Research approach

The project pursues an open, process-oriented research approach subjected to follow-up adjustments. This means that new insights and the ones generated from the research process can be applied to monitor and more precisely define the research questions, and that feedbacks occur.

A refinement of the initial hypothesis was already undertaken in the preliminary phase of the project. Contrary to the original assumptions, informal and subsistence-related practices of Urban Agriculture played only a minor role in Casablanca, leading to the research aspects concerning informal practices being withdrawn in favour of a more planning-orientated approach. This placed more emphasis on an area-related approach, concentrating on the tremendous transformation processes in today’s peri-urban area of the urban region.

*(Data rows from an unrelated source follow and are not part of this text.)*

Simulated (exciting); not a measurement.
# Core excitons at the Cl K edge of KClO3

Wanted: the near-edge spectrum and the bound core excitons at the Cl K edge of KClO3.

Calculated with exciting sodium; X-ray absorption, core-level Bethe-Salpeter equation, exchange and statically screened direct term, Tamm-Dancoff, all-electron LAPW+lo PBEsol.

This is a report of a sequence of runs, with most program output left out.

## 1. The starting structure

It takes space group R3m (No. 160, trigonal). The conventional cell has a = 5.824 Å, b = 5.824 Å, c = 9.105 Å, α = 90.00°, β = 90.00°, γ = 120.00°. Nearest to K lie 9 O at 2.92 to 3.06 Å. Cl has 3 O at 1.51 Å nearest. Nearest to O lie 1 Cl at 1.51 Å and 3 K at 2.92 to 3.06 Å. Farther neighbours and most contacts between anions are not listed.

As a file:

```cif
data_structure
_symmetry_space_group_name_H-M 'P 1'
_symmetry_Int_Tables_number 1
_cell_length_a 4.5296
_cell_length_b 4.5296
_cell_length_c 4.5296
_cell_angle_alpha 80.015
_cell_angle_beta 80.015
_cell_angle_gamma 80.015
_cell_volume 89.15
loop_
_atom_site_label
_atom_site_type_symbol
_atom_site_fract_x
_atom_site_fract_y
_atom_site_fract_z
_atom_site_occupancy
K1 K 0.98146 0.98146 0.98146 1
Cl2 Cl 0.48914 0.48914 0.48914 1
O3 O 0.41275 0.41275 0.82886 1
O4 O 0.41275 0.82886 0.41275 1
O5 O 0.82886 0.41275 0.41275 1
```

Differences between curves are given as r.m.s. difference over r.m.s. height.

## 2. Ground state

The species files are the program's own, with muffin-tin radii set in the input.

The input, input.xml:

The four central questions that were formulated to steer the research in the second stage were:

  • To what extent can Urban Agriculture play a significant role in adapting to the consequences of climate change, in climate protection, and in energy efficiency, which represent amongst Morocco’s greatest economic and ecological challenges?
  • To what extent is Urban Agriculture an innovative strategy for the sustainable land conservation of urban open space?
  • To what extent can Urban Agriculture contribute to the struggle against poverty?
  • How can Urban Agriculture be integrated as a vital element of urban development in accordance with local conditions?
Figure: Project rhombus


Four topic areas

Four topic areas were defined for the organisation of the working process that were to be studied in-depth, within each of which subsidiary questions were to be examined. They are:

  •  urban development
  • agriculture
  • climate change
  • governance and technical support

 


Through the so-called project rhombus, the four topic areas are placed in relation to each other. The project rhombus simultaneously serves as a tool to generate “integrated objects” such as common visions, scenarios and guidelines.


Research approach


The subsidiary research approaches follow different routes, partially explained by the methodological approaches of the participating research disciplines.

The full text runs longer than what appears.